The ignobler aspects of life,-nutriment of the comic sense,—were not ignored. The new school of poets, however deficient in the higher vision, were keen observers of actuality; and among them the satiric spirit, though not militant as in the days of Dryden, was still active. The value which they attached to social culture is again shown in the persistence of the sentiment that as man grew in civility he became less ridiculous. The peccadilloes of the upper classes they treated with comparatively gentle humor, and aimed their strokes of satire chiefly against the lower. Rarely did they idealize humble folk: Gay's Sweet William's Farewell to Black-Eyed Susan is in this respect exceptional. Their typical attitude is seen in his Shepherd's Week, with its ludicrous picture of rustic superstition and naive amorousness; and in Allan Ramsay's Gentle Shepherd, where the pastoral, once remote from life, assumes the manners and dialect of the countryside in order to arouse laughter.

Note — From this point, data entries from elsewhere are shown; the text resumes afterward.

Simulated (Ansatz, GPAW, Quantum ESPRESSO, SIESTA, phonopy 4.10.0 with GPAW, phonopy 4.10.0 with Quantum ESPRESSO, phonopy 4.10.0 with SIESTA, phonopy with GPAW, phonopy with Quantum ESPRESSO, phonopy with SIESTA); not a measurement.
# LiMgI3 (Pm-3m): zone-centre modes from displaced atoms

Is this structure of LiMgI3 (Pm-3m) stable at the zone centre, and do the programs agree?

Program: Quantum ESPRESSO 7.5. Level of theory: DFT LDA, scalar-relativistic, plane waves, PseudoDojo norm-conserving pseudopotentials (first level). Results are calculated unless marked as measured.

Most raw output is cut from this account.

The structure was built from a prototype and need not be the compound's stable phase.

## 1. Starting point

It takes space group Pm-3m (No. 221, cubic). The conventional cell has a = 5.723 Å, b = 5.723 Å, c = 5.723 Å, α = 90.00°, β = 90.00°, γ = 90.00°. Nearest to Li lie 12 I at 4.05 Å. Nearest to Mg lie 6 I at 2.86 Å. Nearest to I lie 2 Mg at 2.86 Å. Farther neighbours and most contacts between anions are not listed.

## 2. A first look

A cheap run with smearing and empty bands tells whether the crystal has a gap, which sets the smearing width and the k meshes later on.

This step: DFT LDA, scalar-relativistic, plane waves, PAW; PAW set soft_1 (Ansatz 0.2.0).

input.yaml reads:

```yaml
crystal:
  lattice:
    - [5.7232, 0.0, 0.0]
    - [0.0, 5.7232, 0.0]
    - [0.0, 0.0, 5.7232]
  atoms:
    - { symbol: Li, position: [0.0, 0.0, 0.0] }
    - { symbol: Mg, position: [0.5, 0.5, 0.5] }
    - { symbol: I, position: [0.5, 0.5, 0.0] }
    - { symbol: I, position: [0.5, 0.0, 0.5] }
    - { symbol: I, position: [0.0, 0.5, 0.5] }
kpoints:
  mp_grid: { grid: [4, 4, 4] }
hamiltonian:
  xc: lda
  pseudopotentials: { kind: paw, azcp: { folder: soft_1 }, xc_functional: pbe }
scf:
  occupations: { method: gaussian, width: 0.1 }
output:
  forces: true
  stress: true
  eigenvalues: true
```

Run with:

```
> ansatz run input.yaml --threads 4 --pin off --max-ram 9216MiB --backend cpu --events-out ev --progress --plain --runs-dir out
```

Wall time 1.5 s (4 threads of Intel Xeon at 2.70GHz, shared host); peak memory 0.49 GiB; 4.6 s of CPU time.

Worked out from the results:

The obvious fact that these poets centered their attention upon Man, particularly in his social life, and that their most memorable productions are upon that theme, led posterity

to complain that they wholly lacked interest in Nature, were incapable of delineating it, and did not feel its sacred influence. The last point in the indictment, and the last only, is quite true. No one who understood and believed, as they did, the doctrines of orthodoxy could consistently ascribe divinity to Nature. To them Nature exhibited the power of God, but not his will; and the soul of Man gained its clearest moral light directly from a supernatural source. This did not, however, imply that Nature was negligible. The celebrated essays of Addison on the pleasures of the imagination (Spectator, Nos. 411-414) base those pleasures upon the grandeur of Nature; upon its variety and freshness, as of "groves, fields, and meadows in the opening of the Spring"; and upon its beauty of form and color. The works of Nature, declares Addison, surpass those of art, and accordingly "we always find the poet in love with a country life." Such was the theory; the practice was not out of accord therewith. Passages appreciative of the lovelier aspects of Nature, and not, despite the current preference for general rather than specific terms, inaccurate as descriptions, were written between 1700 and 1726 by Addison himself, Pope, Lady Winchilsea, Gay, Parnell, Dyer, and many others. Nature worshippers they were not. Nature lovers they can be justly styled,-if such love may discriminate between the beautiful and the ugly aspects of the natural. It is characteristic that Berkeley, in his Prospect of Planting Arts and Learning in America, does not indulge the fancy that the wilderness is of itself uplifting; it requires, he assumes, the aid of human culture and wisdom,-"the rise of empire and of arts,"—to develop its potentialities.

A generation which placidly adhered to the orthodox sentiments of its predecessors was of course not moved to revolutionize poetical theories or forms. Its theories are authoritatively stated in Pope's Essay on Criticism; they embrace principles of good sense and mature taste which are easier to condemn than to confute or supersede. In poetical diction the age cultivated clearness, propriety, and dignity: it rejected words so minutely particular as to suggest pedantry or specialization; and it refused to sacrifice

simple appropriateness to inaccurate vigor of utterance or meaningless beauty of sound. Its favorite measure, the decasyllabic couplet, moulded by Jonson, Sandys, Waller, Denham, and Dryden, it accepted reverently, as an heirloom not to be essentially altered but to be polished until it shone more brightly than ever. Pope perfected this form, making it at once more artistic and more natural. He discountenanced on the one hand run-on lines, alexandrines, hiatus, and sequence of monosyllables; on the other, the resort to expletives and the mechanical placing of cæsura. If his verse does not move with the "long resounding pace' of Dryden at his best, it has a movement better suited to the drawing-room: it is what Oliver Wendell Holmes terms

The straight-backed measure with the stately stride.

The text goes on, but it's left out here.